Mid 50s is a geezer diving. What was he thinking? Granted, he could be extremely healthy for a 50+ year old man. But that is still a geezer. A woman at around 55 to 60 is still a fine beauty if she cares for herself. For a man, even if taking care of himself, that is a geezer diving. He should have not attempted that. Rest in peace Guy Garmon.
Diving in such depth is not the smarter thing in the world without special training and experience. The best that he had to do is to use a Kirby Morgan band mask or Helmet.
I can't even watch this. Go read the ScubaBoard threads on this incident properly and re-do this video. There is *nothing* new that was going to be discovered by his record attempt. The effects of depth on the human body are already *well* documented and understood from military and commercial diving and experiments.
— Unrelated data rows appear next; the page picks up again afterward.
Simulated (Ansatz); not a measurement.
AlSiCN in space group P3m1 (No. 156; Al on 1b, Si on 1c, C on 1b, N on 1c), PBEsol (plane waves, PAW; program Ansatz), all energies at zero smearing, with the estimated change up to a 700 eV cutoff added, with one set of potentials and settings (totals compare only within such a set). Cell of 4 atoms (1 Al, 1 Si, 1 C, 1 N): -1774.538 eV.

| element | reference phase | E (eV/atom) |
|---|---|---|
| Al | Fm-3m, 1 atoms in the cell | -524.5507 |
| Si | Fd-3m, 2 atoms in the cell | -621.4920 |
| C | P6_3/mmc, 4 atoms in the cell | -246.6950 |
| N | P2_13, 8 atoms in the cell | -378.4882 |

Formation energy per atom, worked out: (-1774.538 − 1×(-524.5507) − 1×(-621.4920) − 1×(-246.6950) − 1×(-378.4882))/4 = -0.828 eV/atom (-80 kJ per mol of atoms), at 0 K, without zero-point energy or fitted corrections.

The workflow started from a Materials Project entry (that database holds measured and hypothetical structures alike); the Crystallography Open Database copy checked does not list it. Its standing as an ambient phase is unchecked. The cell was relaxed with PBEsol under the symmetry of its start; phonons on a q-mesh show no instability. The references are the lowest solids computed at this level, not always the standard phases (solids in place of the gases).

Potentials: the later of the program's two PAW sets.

Fast foreword 10 minutes to get to the story. The first 10 minutes is interesting, but has nothing to do with the actual incident itself. And why keep the trimix gas percentages and dive plan secret? This isn’t some classified military operation. Plus, when you DO get to the story, there are really no details about how the incident unfolded. And BTW, and it’s SHECK Exley, not SHACK Exley. Possibly the greatest diver of all time.
You may have confused it with something else, the partial pressure of oxygen stays within physiological limits during a dive and does not cause this. HPNS is a manifestation of helium, which might cause substantial lipid membrane distortion. (Also an instructor.)
Also you have no knowledge of basic physics, not even classical mechanics which are includes the knowledge of pressure - something every person that went through grade 6 should know. You know literally nothing about the mechanics of diving. So do your research before making your video please.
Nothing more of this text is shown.